Designing unearthly animals is a game anyone ran play but there are some logical rules — the same ones that apply on Earth theoretically apply elsewhere. The most basic rule is that life evolves in response to the nature of the environment. One major feature of our environment is something we rarely think about — gravity. But what kinds of animals would you find on a planet where gravity is three times as strong as on Earth? Or only two-thirds as strong? What if the planet were hotter overall? Or colder? Wetter or drier? By combining these variables, we arrived at nine imaginary planets, and for each one I designed three animals — terrestrial, aquatic and aerial. What follows are some of my candidates for an interstellar zoo.
The pair of biped antelope (above, right*) are from a low-gravity, temperate planet. Each has a mass equivalent to a donkey on Earth (about 600 pounds) but on its native planet it weighs only 400 pounds. A deep chest houses a large heart and voluminous lungs for extracting oxygen from the relatively thinner atmosphere of their planet.

Bipedalism would be far commoner for large animals on a lower-gravity planet than it is on Earth. The two limbs available for support would be under less stress so they would not have to be as precisely engineered or as strong. Unlike a kangaroo, the only large mammal on Earth besides Man that is a biped, these green antelopes are striders, not hoppers. Their short tails are the clue: Large hoppers always need a long tail for a counterweight, but striders can operate with or without such apparatus.

The green antelope are social animals and do not use their horns in defense against predators: Their only effective defense is flight. The males use the short hooked horns in combat over females. Such fights are violent, but few individuals are injured owing to the ineffective positioning of the hooks on the horns.
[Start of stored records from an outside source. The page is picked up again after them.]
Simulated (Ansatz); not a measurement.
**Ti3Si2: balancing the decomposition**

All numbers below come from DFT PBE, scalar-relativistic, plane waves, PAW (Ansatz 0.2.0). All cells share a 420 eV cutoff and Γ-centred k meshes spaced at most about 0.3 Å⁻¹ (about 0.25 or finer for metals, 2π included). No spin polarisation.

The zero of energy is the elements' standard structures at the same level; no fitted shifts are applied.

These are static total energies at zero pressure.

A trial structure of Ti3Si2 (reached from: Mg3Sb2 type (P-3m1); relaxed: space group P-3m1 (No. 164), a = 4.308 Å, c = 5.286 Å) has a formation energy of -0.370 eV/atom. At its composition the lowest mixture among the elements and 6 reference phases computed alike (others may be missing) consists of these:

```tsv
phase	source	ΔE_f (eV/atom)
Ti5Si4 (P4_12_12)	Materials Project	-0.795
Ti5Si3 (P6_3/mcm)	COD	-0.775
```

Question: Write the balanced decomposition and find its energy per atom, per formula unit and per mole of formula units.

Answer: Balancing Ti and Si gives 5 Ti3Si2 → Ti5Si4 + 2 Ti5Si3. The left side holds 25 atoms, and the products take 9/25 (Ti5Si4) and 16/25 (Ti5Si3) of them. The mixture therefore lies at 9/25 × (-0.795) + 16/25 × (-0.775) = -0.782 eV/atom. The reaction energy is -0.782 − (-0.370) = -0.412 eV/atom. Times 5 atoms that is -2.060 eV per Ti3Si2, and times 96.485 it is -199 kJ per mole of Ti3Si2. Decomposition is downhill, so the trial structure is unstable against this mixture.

The hexalope (below, left) is a six-legged herbivore that evolved on a planet with a very dry climate and gravity similar to Earth's. Because there is so little water on the planet, the fishlike predecessors of land animals were bottom crawlers in shallow, often seasonal seas and lakes, rather than being open-ocean swimmers as were the first fish of Earth. Early marine organisms on Earth had multiple pairs of fins but lost them when they became true swimmers: For a free-swimming, torpedo-shaped object, two sets of diving planes are both necessary and sufficient. So when certain earthly fish began to move out of the sea onto land, the four fins became four legs. In contrast, on the hexalope's world, the original bottom-dwelling fish/crabs were direct ancestors of the land-living forms and their terrestrial descendants retained multiple sets of limbs.
There are advantages to having six legs. For example, hexapodal locomotion provides a support tripod for the animal even at fast gaits. (Four-legged animals have a stable tripod of limbs when walking but not at faster gaits.) An animal with a large central nervous system would not encounter any problems of coordinating its six legs, as one might at first think. After all, earthly insects with three pairs of legs are hardly noted for their well-developed mental powers but most of them walk just fine.
The hexalope is a social animal. Any combat that occurs between members of the species is highly ritualized. This is necessary because the long, multiple forked, backward-projecting horns are lethal. Highly evolved social animals rarely kill each other in combat: The primary use the animals have for their horns is self-defense against predators and both male and female hexalopes are so armed.
The striping of the head and tail is a kind of disruptive coloration which confuses a stalking predator as to the direction the hexalope will bolt if it is charged. The dark glandular patches on the legs are the sources of odors that are important in communication within a herd.
Once one gets over the idea that an antelopelike creature might have only two legs or might have six legs, there is nothing so surprising about these first two animals. Extraterrestrial animals should, one may think, be outlandish — but once one understands the conditions of their world and how these are most likely to affect evolution, nothing is really outlandish — and nothing is commonplace, either, unless you are the sort of person who could objectively consider a giraffe as a commonplace and predictable creature, having never heard of one before.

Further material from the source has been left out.